Thank you. I think all of you share the fact that as this was the first time making protective gowns for all of you, there must have been extra time, labor cost, and expenses needed.
Furthermore, you had to split the time which you normally spend on making your company’s regular products. Didn’t you have any concerns about that?
Especially in our case, many of our products are sold in department stores, but starting in April, the same month the ad ran in the paper, department stores were closed down.
Yes, that’s true.
At the same time, we also stopped getting orders from apparel manufacturers, leaving us in a difficult spot trying to keep employment up as well. This was a way to help us with that and be able to contribute as well, so we decided to raise our hand to join.
How about you, Mr. Nakamura? Were you in a similar situation with automotive seats?
Yes, we were. We had some workers from temporary agencies, and now we are mostly operating this work with trainees.

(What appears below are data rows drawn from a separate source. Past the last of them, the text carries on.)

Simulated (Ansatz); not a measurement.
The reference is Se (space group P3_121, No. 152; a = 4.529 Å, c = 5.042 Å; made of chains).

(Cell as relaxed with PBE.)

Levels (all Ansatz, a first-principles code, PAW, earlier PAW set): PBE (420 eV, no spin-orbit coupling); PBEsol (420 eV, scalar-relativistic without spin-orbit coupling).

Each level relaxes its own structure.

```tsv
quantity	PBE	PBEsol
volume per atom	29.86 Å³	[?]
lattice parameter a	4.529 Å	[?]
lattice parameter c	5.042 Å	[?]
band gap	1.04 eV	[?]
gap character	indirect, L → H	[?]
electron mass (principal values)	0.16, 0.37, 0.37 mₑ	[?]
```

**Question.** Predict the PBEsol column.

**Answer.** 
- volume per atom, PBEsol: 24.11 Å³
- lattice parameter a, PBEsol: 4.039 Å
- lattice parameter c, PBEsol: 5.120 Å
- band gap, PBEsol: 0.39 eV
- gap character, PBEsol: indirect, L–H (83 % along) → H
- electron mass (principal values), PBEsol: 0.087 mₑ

I was given a tour of the protective gown production and processing site at Funahashi, and witnessed how dramatically things changed after Toyota became involved. Did you have any changes by introducing the Toyota Production System?
Well, typically our work patterns changed every day or once every two days anyway. Now, however, we’re just making one kind of protective gown for an extended period of time. Under this type of production, Toyota has repeatedly gone on about the “importance of one second” in the process.
He’s right about Toyota’s emphasis on that!
Since our work pattern used to vary daily, we hadn’t fully pursued (the importance or work efficiency of one second), but now that we’ve switched to making the same thing every day, it is really possible to see how much “one second” can make a difference.
That’s true. You can’t measure as easily if you’re always changing things or patterns.
Yes, that’s it. I think that has been the greatest benefit or learning for us.
Doesn’t Toyota also ask about defects, what the root cause was (of the defect), and then what you’re going to do to improve it?
That’s right, yes.
No offense. Using the production analysis board has allowed us to understand a lot of things from various departments. Because of that we’ve changed our processes from what we did before, such as having one person work alone to create a process from start to finish, to now doing things as a team.
Once we achieve or exceed a target, Toyota would tell us that it the higher number becomes the new target, so we’re always moving higher and higher, and our productivity has gone up by leaps and bounds.
Toyota gave us a lot of guidance about how ‘monozukuri (manufacturing) is really about developing people,’ and this was another chance for us to learn that developing people is to do things through teamwork.
In some ways we were surprised by their incredible sense of speed and efficiency.
It’s about how they use their time and how they place value on getting the team members involved and working right there together with workers. So we learned a lot from them about how to use time, and how to do things efficiently.
We learned from Toyota about what efforts were needed to quickly eliminate the loss in each process by deeply checking the defects and where the defects happened so that kaizen could be implemented.